[lbo-talk] recipe

Chuck Grimes cgrimes at rawbw.com
Fri Nov 20 19:52:13 PST 2009


Okay, asswipe, that's the way to fuck up a 17.00/lb cut of meat.

Screw potatoes. They resist the best meat flavors. You can sort of get around this with re-baked with cheddar, or whip up the classic sour cream (add some horse radish) and fresh chives. But then that doesn't go with the wine.

So start the rice first in a rice cooker. Use white and a mix of wild and white. Make something like a pilaf (lemon, garlic, parsley, wine, salt and pepper). Grind fresh spices including lemon peel in a mortar and pestle. Look it up lazy.

Get out a vegetable like fresh peas and get them out of their pods and cleaned. Steam.

Other variations include using a wok to stir fry a mixed vegetable like carrots, broccoli, bell peppers and shallots, maybe some tarragon. Use something like peanut oil, a super heated wok, toss and move around to get crispy edges. Add a small amount of water then some spice---just enough to create steam, and cover briefly to finish. You can also use sesame oil, just enough to coat the wok. Sesame oil, smokes at a lower temperature than peanut oil, so you get some smoke flavorings if you don't use any water or white wine.

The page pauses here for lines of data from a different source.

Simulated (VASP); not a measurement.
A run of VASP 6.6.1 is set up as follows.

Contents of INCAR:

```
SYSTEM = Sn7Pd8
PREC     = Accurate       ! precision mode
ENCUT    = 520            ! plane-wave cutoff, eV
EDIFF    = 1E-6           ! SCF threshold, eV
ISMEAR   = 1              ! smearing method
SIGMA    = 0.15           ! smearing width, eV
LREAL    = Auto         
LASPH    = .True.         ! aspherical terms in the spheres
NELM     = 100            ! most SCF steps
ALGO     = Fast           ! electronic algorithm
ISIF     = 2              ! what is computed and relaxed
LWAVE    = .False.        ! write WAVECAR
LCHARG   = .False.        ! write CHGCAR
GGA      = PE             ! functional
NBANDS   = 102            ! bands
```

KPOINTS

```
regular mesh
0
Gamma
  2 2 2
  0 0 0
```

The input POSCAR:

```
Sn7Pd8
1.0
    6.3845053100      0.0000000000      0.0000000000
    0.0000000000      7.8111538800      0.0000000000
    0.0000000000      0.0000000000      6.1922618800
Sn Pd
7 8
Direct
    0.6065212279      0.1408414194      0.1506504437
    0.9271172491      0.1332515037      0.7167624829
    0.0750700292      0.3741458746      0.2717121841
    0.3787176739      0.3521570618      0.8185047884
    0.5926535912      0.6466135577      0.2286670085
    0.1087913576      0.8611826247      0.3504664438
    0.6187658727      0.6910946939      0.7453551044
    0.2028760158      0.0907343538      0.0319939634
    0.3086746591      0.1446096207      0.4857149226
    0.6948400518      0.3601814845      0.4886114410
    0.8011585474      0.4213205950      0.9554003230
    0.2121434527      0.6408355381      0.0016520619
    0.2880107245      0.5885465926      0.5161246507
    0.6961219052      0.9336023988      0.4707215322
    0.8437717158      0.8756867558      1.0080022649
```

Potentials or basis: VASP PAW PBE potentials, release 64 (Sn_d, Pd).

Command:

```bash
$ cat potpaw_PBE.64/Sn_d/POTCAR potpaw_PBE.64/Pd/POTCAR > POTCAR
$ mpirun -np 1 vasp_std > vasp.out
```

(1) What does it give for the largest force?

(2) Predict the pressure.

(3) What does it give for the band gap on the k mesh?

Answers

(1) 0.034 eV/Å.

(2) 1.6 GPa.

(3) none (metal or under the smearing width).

What you want to do is weave a series of separate flavors around the meat, which means, using mushrooms, garlic, pepper, wine, bread, cheese and various vegetable combs. So figure that out first fuckwad before you waste too much fucking money on meat. And another thing, screw the supermarket. Go to a butcher shop where they work up their cuts off quarters and halves, instead of buying meat pre-cut. They will have extra fat and bones you can use. Meat is juicier and better when it isn't exposed to air and painted with chemicals to make it look bright red, stupido.

Starting with a rib-eye, buy it with the bone and whatever fat, cut off the bone and trim the fat and save both. The bone goes with other beef bones for stock or onion soup, asshole. Take the fat and juilienne (across the grain) into thin slivers. Next get out the garlic and crush and chop. Add fat, garlic and olive oil to a skillet. Yes the extra virgin shit (Spanish and Middle Eastern varieties have stronger flavor. I've got a full bottle of Greek at the moment.)

Cook up the garlic until light gold, now add three, four, five sliced mushrooms, medium thick slice, including the trunks. Turn heat down to slow slimmer. Add a mix of herbes du provence with lavender, Yeah lavender. Clean your ears and pay attention. Now fill in more olive oil because the mushrooms soak it up. Add some California Cabernet Sauvignon, just any decent drinking brand. Cab is a grape variety and is often mixed with other varieties like Merlot. BV if its over four years old is a good heavy smooth one, with smoke and some pepper, and fruit after taste. The French and Italians use the estate names and regions, so read your fucking wine book. Burgundy is a region, not a kind of wine. Chablis is a town in Burgundy, noted for its white grape varieties, so there are white burgundies. My favorite California brand is Louis M. Martini.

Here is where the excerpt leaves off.